The hidden lies behind 5 state slogans
State slogans range from official Latin mottos to long-lasting tourist campaigns, and every state has at least a couple. But just because slogans are famous doesn’t mean they’re true. These five famous slogans are a shade misleading or misunderstood—and that makes them more interesting.
1. Virginia: Virginia is for Lovers
The Lie: The slogan is about honeymooners and romantics.
The Truth: It’s actually about people who love stuff (like history).
The slogan Virginia Is For Lovers is one of the most successful ever, and it continues to be used 45 years after it was created. Part of the appeal is the kitschy, slightly risqué idea of a state appealing to lovers. The only problem is that it’s not meant to be used that way at all.
The state’s tourism site has the full story. In 1969, copywriter Robin McLaughlin proposed a tagline that played off a Lovers theme. For a beach ad, it would read “Virginia is for beach lovers,” while for a historical attraction ad it might say, “Virginia is for history lovers.” The approach would extend to all of Virginia’s attractions. Later, higher-ups shortened it to “Virginia is for Lovers.”
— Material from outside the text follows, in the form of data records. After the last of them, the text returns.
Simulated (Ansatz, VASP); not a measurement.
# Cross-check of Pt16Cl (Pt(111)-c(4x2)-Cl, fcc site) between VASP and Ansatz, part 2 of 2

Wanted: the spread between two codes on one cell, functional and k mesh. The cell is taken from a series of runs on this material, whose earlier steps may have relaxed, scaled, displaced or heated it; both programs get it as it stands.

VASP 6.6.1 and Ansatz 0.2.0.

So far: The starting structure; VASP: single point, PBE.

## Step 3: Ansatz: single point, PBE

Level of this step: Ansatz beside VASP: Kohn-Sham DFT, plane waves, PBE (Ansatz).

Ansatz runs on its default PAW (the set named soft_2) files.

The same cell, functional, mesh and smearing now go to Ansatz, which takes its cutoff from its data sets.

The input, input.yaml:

Virginia hasn’t shied away from the more romantic interpretation of its slogan—the first ad using it debuted in Modern Bride. However, the state’s brand style guide sticks to the original, general love rather than the popular romantic version. It explicitly says not to use “Virginia Is For Lovers” in conjunction with romance. Meanwhile, the “Virginia is for history lovers” and “Virginia is for wine lovers” versions are still OK. That’s probably news to most lovers who’ve seen the slogan.
2. Texas: Don’t mess with Texas
The Lie: The slogan is all about how tough Texans are.
The Truth: The slogan is about not making a mess.
Don’t Mess With Texas has become a catchphrase for tough Texans, but it isn’t about rugged independence in the lone star state. In fact, it’s about littering.
The Texas Department of Transportation began using the slogan in 1985 as part of an anti-littering campaign. According to CNN, admen Mike Blair and Tim McClure came up with it to appeal to “bubbas in pickup trucks.” The campaign is widely credited with reducing litter in the state.
It quickly took on a meaning beyond litter, of course. The Texas Department of Transportation doesn’t mind—they have a trademark on the slogan and make a commission off every piece of merchandise sold.
3. Minnesota: The Land of 10,000 Lakes
The Lie: Minnesota has 10,000 lakes and the most of any state.
The Truth: They have more than 10,000 (but not the most of any state).
Minnesota has a lot of lakes. But the 10,000 number is a marketing fiction. 11,842 lakes In Minnesota have been counted. But that’s just the beginning, because other states should hold the lake title.
Alaska has three million lakes (yes, 3 million), Wisconsin has 15,000 lakes, and Michigan has 62,000 lakes, at least 26,000 of which are larger than an acre. Disputes about the definition of a lake may shift the contiguous U.S. title between Minnesota, Wisconsin, and Michigan, but Alaska is definitely the overall winner, despite Minnesota’s slogan.
4. Georgia: Georgia On My Mind
The Lie: It’s from the Ray Charles song about the state.
The Truth: Before Ray sang it, it was a Hoagy Carmichael song about a person.
Georgia On My Mind is such a classic standard that the state adopted it for a slogan. While most of us are familiar with the Ray Charles version, it was actually written by Hoagy Carmichael and Stuart Gorrell. And it may not have been about the state at all.
If you listen to the lyrics, it’s clear the song could be about a state or a woman—they’re ambiguous. And it doesn’t hurt that Stuart Gorrell’s lyrics—the only lyrics he ever wrote—work well with Hoagy’s sister, Georgia Carmichael. Even if the song was about the state instead of the girl, Gorrell and Carmichael weren’t authentic Georgia boys like Georgia-born Ray Charles. They were both born and raised in Indiana, and the song was written at a party in Jackson Heights, Queens.
5. North Carolina: First in Flight/Ohio: Birthplace of Aviation
The Lie: One of these states was first to fly.
The Truth: Connecticut may have beat them to it.
The dueling slogans of North Carolina and Ohio mean one of the states is wrong. The debate centers on whether unpowered or powered flight should count as first (along with a few other quibbles). If you take the side of one state, the other must be wrong. But there’s a chance that neither can claim the title.
In 1901, Gustave Whitehead may have flown for a half-mile, two years before the Wright brothers. Gustave wasn’t in Ohio or North Carolina—he was in Connecticut. The claim is far from settled, and many historians take the side of the Wright brothers. Regardless, either North Carolina or Ohio has a slogan they shouldn’t use, and if Gustave Whitehead flew first, both states are overstepping history.